Monday, April 4, 2011

#19: MVP Baseball 2005

The last of EA's MLB games was its best, without a doubt.  MVP Baseball 05 brought all of the polished gameplay of the previous years while including 2 fantastic minigames and a time-sucking owner's mode.

It took the monotony of a 162-game season and made additions to get you through it.

The gameplay was great.  I'm going to keep it simple because we all know how a baseball game should play.  This one played the way it should.

The owner's mode was a carryover from Madden's owners modes.  However, in the Madden games, you were only dealing with your team.  In this game, you were dealing with minor league teams which meant that if you wanted to, you could manage an array of talent across all skill levels.  The multiplayer franchise mode was back and it's a shame that it's not in every sports game.  A common practice for Brad, Tych, and I would be to fantasy draft our separate teams and then simulate the season making our own free agent picks to see how we would do.  It was excellent and made us feel like managers.

The minigames put MVP over the top for me.  I've never been good at sports gameplay.  So, when EA added in a couple minigames that were addictive and forced you to learn the hitting and pitching controls, it ended up benefiting me greatly.
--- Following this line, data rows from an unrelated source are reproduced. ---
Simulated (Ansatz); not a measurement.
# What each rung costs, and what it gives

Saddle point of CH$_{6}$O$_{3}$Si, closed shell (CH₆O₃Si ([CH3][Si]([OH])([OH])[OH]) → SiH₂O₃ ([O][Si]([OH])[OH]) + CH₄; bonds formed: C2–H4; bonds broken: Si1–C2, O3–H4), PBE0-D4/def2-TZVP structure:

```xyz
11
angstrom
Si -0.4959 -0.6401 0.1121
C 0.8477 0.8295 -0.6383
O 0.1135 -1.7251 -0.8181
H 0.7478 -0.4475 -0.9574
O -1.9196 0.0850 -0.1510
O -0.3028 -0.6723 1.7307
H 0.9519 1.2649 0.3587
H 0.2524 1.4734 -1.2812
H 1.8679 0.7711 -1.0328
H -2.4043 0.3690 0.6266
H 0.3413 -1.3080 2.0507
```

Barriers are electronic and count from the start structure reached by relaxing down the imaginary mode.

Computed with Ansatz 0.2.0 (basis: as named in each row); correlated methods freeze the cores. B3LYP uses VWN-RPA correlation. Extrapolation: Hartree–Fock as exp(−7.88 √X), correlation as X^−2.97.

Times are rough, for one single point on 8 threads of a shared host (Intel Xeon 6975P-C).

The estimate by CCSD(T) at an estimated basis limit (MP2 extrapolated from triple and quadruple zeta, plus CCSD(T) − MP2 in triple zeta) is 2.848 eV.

The hitting game had you striking BP pitches to whatever area of the field they wanted you to.  If you hit it to that area, you got a bonus.  The pitching game had you locating specific pitches to tiny areas of the strike zone to clear out colored blocks and get you big points.  They both served no purpose, but were insanely fun and made me better at the game.

Unfortunately, because of 2K's move to monopolize video game baseball (which was caused by EA's move to monopolize video game football), there hasn't been an EA MLB game since.  Let's hope that'll change in the near future.